Speech-recognition software has been waiting in the wings for so long, you do have to wonder if it will ever make centre stage.
Technical problems have hindered the technology from its conception at Bell Labs in 1952, when researchers invented a system that recognised spoken numbers over a phone.
A lot of improvements have flowed under the bridge since then, with the technology now popular in call centers, directory assistance services and voice portals - speech-driven data services supplying the likes of airline arrival/departure information, weather forecasts etc.
Opus Research and Datamonitor are predicting big things for the technology - particularly in the area of voice-driven mobile search. Search terms are spoken into a mobile device, rather than typed in. The improved technology along with falling costs of processing power and storage capacity has made this area of the technology more accurate for businesses to use in communicating with customers
Locally the Inland Revenue Department uses a voice portal for customers to secure tax returns. After a letter notifying me of a tax return I rang the IRD phone number to connect to the portal. An automated voice service asked me to say my IRD number, and repeated it back to me. Then the portal asked me to say yes to confirm my bank account number nominated in the letter was the one I wanted the money deposited in. The hardest part was to resist the urge to thank the automated machine/voice that had so kindly agreed to put money in my bank account - instead I just hung up.
That’s all well and good with speech recognition being utilised over the telephone and as a search device on mobile applications. Though its use in the car, in the office and at home has some severe human limitations.
An 20-year-old driver is hurtling down a winding country road at night when his drunken mate in the back seat screams out ”lights-off”. Not funny and quite possibly fatal. And as for your suburban dad zipping down the highway, how will he react when his wife decides the wipers should be on now because it is raining hard enough for her.
The two examples are why I believe speech recognition in a car is a no-brainer. The driver loses control of some basic functions and I personally wouldn’t want a bar of that technology in any car I was driving.

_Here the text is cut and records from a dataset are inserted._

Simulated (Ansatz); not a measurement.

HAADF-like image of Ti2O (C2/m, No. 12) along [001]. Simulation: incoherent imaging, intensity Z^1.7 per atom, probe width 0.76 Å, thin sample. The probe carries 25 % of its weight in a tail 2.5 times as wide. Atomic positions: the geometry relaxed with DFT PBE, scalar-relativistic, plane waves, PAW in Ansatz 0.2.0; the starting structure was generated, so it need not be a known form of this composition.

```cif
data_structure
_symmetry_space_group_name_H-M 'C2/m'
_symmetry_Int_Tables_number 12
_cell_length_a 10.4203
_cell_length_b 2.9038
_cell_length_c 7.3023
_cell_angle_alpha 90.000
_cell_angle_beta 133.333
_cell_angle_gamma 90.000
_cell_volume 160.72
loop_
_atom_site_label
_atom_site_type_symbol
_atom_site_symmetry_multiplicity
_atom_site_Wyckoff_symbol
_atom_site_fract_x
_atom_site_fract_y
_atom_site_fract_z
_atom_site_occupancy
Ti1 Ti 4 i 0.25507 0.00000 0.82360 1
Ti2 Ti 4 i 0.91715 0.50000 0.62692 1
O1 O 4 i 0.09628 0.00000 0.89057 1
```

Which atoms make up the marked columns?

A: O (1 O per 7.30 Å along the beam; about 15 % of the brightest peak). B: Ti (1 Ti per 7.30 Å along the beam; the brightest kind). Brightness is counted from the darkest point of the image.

And at the office, you might like to finish your day by saying ”computer off”. Just don’t say it loudly or you might turn off your fellow-workers’ PCs.
The scenario for speech recognition uptake in the home isn’t that great either. For those living alone speech recognition for light switches, TVs, stereos etc would be a disaster. One day you’re authoritatively giving commands to your appliances and before you know it the years roll over and you’re saying out loud. ”Where is the newspaper?”, ”I must feed the cat” while alone in the house.
Consider speech-recognition technology in a house with six 20-something flatmates, (worse, five of them are graduates of Otago university!) - hmmm, I could pass on that lifestyle option
In terms of people switching devices on and off by voice commands, I think the humble physically-operated switch and its more nifty cousin, the remote control, are safe for a while longer.
And for those who think speech-recognition software will allow them to dictate the great novel that is just bursting to get out. Forget it. The best speech-recognition software that will ever be invented will not compensate for a lack of talent. If you have not been able to type your great novel, don’t think your going to be able to recite it.




Hi there,
Just wanted to shed some light on how speech is used in cars today, because I think your examples suggest that speech in cars is dangerous. If anything, speech in cars increases safety.
First off, there are voice-activated dialing capabilities, so that people are making phone calls with their voice instead of looking down at a cell phone or paging through an address list.
Secondly, there are navigation systems. Much better to enter in an address by voice than to be distracted trying to manipulate a touch screen while going down the highway.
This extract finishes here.